We were supposed to climb Phnom Bakheng for a view of Angkor Wat at sunset, but Choeun’s warning that 3,000 other people may choose to do this today makes it sound quite unappealing.
Instead we climb up at the very end of the day to capture the best light on Angkor Wat.
There are elephants available to take you up to the ruins and, had the rides been half the cost, Lane and I would have taken advantage of that option. But the trek up is easy and pleasant enough and by now we have scrambled up enough ruins that navigating these steep stairs once we reach the temple isn’t too difficult either.
Phnom Bakheng itself is a rather dilapidated ruin, as those things go here, but it offers amazing views over the countryside, a nearby shrine, the distant hills along Tonle’ Sap, the waters of West Baray (a vast ancient reservoir), and – of course – Angkor Wat.
We sit, admire the views, and relax until the local TV news camera shows up. (Really.) The crowds can’t be far behind.

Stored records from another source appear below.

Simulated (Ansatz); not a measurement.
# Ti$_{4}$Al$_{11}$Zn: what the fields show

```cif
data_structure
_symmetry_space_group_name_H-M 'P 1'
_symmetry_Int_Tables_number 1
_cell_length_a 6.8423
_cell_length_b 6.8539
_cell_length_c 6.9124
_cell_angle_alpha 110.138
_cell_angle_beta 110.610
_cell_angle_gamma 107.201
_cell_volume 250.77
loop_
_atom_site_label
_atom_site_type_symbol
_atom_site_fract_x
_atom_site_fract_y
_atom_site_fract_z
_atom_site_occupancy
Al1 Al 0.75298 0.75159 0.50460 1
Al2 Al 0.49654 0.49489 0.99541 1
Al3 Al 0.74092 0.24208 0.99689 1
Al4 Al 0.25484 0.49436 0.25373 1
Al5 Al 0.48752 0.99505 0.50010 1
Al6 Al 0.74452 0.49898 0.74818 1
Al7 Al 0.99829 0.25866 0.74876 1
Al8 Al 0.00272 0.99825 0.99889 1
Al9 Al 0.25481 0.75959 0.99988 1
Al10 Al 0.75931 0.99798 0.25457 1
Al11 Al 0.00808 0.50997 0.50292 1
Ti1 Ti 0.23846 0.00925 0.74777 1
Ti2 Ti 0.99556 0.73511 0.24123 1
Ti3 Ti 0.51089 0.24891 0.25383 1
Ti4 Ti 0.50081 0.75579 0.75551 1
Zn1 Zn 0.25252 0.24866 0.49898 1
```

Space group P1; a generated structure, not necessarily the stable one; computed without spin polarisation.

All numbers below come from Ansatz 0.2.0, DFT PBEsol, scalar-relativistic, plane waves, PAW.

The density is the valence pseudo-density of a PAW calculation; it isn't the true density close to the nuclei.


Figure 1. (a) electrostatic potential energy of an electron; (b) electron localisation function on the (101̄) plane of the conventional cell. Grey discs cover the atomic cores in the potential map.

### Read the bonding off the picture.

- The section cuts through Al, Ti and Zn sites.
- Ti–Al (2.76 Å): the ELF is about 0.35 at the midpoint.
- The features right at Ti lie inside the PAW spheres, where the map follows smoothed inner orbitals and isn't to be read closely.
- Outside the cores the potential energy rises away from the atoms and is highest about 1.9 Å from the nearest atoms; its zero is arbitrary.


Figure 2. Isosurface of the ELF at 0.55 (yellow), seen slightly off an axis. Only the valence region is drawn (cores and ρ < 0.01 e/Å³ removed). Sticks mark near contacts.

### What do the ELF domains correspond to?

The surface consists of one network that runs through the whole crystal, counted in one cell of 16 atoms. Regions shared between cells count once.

We share the route down with the elephants.
I love the Indian elephants. They are so beautiful, with their mottled faces and placid demeanor. Dave and Carolyn walk ahead of me and Dave pats each elephant as it passes. Meanwhile, Joe makes sure that I am safely at the edge of the trail, as far as possible from these huge beasts.
As we come to the end of the trail, I join Dave and pat one of these gentle-seeming giants as it lumbers past. It’s flank is hard, rough, and unexpectedly hairy.
It IS a bit scary, although I doubt the elephant even notices my touch.